Then a seemingly innocuous question was posed by the moderator: Wasn’t the display of the Viet Cong flag by the demonstrators a “provocative act,” rather like “raising a Nazi flag in World War II?”
Leaping at the comparison, Buckley said that those who “egg on” the enemy to shoot our soldiers in Vietnam should at the very least be “ostracized” the way “pro-Nazi” Americans were. Upon which Vidal interjected, “As far as I’m concerned, the only sort of pro- or crypto-Nazi I can think of is yourself.” In the split second it took Buckley to register this remark, his jaw tightened and his usually cool features contorted in a rictus of hatred. “Now, listen, you queer,” he said, lingering with contempt over the word, “stop calling me a crypto-Nazi, or I’ll sock you in the goddamn face and you’ll stay plastered.”
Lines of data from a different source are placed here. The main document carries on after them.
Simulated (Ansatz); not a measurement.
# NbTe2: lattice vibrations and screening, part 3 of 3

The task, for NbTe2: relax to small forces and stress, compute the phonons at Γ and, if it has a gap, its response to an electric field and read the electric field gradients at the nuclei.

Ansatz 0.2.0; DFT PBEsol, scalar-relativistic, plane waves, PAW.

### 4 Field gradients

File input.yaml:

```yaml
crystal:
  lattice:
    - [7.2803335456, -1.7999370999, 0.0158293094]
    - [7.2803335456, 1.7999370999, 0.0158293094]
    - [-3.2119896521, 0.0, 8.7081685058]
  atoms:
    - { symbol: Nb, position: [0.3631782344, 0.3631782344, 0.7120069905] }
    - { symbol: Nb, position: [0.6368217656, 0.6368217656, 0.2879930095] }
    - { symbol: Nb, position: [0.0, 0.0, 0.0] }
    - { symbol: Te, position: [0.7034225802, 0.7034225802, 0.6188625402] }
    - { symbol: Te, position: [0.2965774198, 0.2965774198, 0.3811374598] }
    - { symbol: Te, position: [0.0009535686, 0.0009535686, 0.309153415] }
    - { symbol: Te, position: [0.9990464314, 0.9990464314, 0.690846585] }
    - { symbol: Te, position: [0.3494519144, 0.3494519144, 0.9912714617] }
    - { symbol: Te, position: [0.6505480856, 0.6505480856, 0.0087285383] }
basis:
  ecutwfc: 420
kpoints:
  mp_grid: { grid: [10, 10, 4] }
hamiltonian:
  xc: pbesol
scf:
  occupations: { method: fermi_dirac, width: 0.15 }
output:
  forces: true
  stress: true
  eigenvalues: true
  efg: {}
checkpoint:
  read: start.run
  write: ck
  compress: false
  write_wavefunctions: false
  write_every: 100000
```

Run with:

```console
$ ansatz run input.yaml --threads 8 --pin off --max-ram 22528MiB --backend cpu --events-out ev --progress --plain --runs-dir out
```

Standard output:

Then, as Vidal blinked his moist eyes and cooed, “Oh, Bill, you’re too extraordinary,” Buckley leaned forward, looking to be on the verge of delivering the sock-to-the-goddamn-face then and there, on live TV. But instead, he fell back again — perhaps under the restraint of a clavicle brace he was wearing under his suit, the result of a broken collarbone he had sustained in a sailing accident — and declared, “Let the author of Myra Breckinridge go back to his pornography and stop making any allusions of Nazism to someone who served in the infantry in the last war.” Whereupon Vidal, who knew that Buckley had never actually made it into combat during World War II, shouted, “You were not in the infantry! Now you’re distorting your own military record!”
As the two men removed their earpieces at the end of the debate, a smiling Vidal whispered to Buckley, “Well, I guess we gave them their money’s worth tonight!”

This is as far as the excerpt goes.